07/11/2011 – Plaintiff’s Memorandum of Law in Opposition to Shorenstein Company LLCs Motion to Dismiss filed in the Sunset Aviation, Inc. Adversary Proceedings by Shorenstein Company LLC before Judge Walsh in the District of Delaware. Plaintiff Alfred T. Giuliano, Chapter 7 Trustee, opposes the Defendant’s motion to dismiss a bankruptcy preference complaint seeking recovery of a single wire transfer made on December 2, 2008 in amount of $443,690.00 (the “Transfer”).   The Defendant’s argument– the Transfer was made by a co-debtor who did not file its petition until May 1, 2009.  The December 2 transfer date is outside of the preference period.   Although the co-debtor cases were substantively consolidated, the Substantive Consolidation Order was not retroactive to the earliest petition date – i.e. nunc pro tunc.  Plaintiff starts its opposition with the observation that the Third Circuit has not addressed the proper calculation of the preference period following the entry of a substantive consolidation order that is “silent” as to its effect on avoidance actions.  Registered users click here to see a copy of this brief.

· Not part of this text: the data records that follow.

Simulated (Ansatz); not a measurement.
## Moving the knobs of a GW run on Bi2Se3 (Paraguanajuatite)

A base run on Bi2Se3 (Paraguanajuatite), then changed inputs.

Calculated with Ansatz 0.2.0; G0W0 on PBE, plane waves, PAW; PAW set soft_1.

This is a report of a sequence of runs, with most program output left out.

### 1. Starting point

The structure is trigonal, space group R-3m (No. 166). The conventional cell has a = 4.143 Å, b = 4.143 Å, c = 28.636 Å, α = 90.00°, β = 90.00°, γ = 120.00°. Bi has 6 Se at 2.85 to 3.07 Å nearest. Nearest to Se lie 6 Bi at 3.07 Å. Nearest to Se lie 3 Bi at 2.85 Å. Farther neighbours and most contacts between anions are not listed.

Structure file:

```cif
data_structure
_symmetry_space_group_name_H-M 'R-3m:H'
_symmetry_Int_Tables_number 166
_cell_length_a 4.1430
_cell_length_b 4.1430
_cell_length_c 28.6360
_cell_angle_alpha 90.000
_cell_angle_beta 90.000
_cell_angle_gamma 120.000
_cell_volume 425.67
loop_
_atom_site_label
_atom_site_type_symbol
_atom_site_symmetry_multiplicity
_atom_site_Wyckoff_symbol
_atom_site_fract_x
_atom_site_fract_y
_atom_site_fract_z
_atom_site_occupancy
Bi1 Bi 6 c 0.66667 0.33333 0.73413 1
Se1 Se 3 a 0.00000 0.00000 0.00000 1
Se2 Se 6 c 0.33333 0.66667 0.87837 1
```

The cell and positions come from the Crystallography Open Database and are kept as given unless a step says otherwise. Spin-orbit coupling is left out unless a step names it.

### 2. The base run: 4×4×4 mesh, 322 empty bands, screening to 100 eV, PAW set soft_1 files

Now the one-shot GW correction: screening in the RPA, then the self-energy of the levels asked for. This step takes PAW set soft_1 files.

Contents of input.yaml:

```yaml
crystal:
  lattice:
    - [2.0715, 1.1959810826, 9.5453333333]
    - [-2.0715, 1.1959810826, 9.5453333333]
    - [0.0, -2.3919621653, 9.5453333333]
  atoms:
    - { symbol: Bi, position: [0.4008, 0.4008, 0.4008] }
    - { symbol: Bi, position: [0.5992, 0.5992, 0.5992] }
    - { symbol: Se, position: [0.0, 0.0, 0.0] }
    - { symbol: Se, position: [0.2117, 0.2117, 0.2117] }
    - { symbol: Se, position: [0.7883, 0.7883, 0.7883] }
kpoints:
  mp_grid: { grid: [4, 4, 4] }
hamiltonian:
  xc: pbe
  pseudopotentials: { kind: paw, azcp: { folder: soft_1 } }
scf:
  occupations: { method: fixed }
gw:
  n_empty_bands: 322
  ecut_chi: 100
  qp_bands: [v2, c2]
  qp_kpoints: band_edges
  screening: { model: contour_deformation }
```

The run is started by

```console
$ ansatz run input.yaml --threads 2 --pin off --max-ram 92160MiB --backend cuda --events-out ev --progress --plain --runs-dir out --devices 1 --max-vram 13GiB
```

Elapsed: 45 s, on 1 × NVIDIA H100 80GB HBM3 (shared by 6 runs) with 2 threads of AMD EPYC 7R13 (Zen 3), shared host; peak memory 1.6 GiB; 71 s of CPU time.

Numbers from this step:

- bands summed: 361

The Plaintiff outlines the Court’s options as follows:

(1)  Adopt the positions of the Sixth Circuit, announced in First Nt’l Bank of Barnesville v. Rafoth (In re Baker &  Getty Fin. Serv., Inc.), 974 F.2d 712 (6th Cir. 1992).  This adoption would mean that “entry of the Substantive Consolidation Order conclusively established that the earliest petition filing date is the operative date by which the preference period is calculated without the need for a nunc pro tunc analysis.”

(2)  Should the Sixth Circuit approach not be acceptable, hold that Plaintiff may now request nunc pro tunc application of the Substantive Consolidation Order.  Plaintiff argues that the balancing of harms test articulated by the Drabkin v. Midland-Ross Corp. (In re Auto-Train Corp.), 810 F.2d 270 (D.C.Cir.1987) justifies nunc pro tunc relief.

The issue before the Court may not be as broad as framed by the Plaintiff.  The operative language of the order sounds only prospectively and limits the purposes of the substantive consolidation:

“Order Further ORDERED that the findings with respect to the substantive consolidation, consolidation for procedural purposes and joint administration of the Debtors herein are made solely with respect to the Debtors for the purposes of facilitating the orderly liquidation of the Debtors in these proceedings”.  [Emphasis Added]

The brief contains a substantial amount of trustee rhetoric.  For example, in its summary, the Plaintiff gives its legal arguments second billing.  Instead, the Plaintiff stresses the need for “equality of treatment of creditors” and other equitable concerns.

Using the date of the Debtors’ earliest filed case embraces the fundamental principle of equality of treatment of creditors, which principle underlies both the purposes of substantive consolidation and the preference statute. The purpose of substantive consolidation is to ensure the protection and equitable treatment of all creditors by treating related entities as a single entity where pre-petition their assets and liabilities were intertwined and treated the same. Likewise, the preference provisions of the Bankruptcy Code are designed to promote the prime bankruptcy policy of treating creditors equally and not favoring any one creditor over other similarly-situated creditors. It is illogical and unjust to allow substantive consolidation for the benefit of all creditors, while at the same time to not treat the Debtors’ creditors in substantially the same manner for preference recovery purposes. Yet, this is exactly what Defendant asks this Court to do. Defendant wants to enjoy the benefits afforded to all creditors resulting from the order for substantive consolidation, including receiving a distribution from the Debtors’ shared assets. Nevertheless, Defendant now objects to the corresponding burdens resulting from application of the substantive consolidation order; namely, being subject to an avoidance action.

Based on the schedules filed in each respective bankruptcy case, JetDirect Aviation, Inc. has no assets available for distribution, while the assets comprising the consolidated estate are provided by Sunset Aviation, Inc. and Regal Jets, LLC. Defendant is listed as holding an unsecured claim in the amount of $164,450.00 in JetDirect Aviation, Inc.’s schedules, but is not listed in the schedules for the two other Debtors.  Absent substantive consolidation, Defendant would not receive distribution on its scheduled claim.  However, Defendant stands to receive a distribution on its claim from the consolidated assets of the Debtors pursuant to the applicable effects of the substantive consolidation order, the motion for which Defendant did not timely object. Thus, Defendant seeks to maximize its distribution, but escape its preference liability, based upon inconsistent application of the substantive consolidation order. Such inequity is fundamentally at odds with the purposes of the Bankruptcy Code.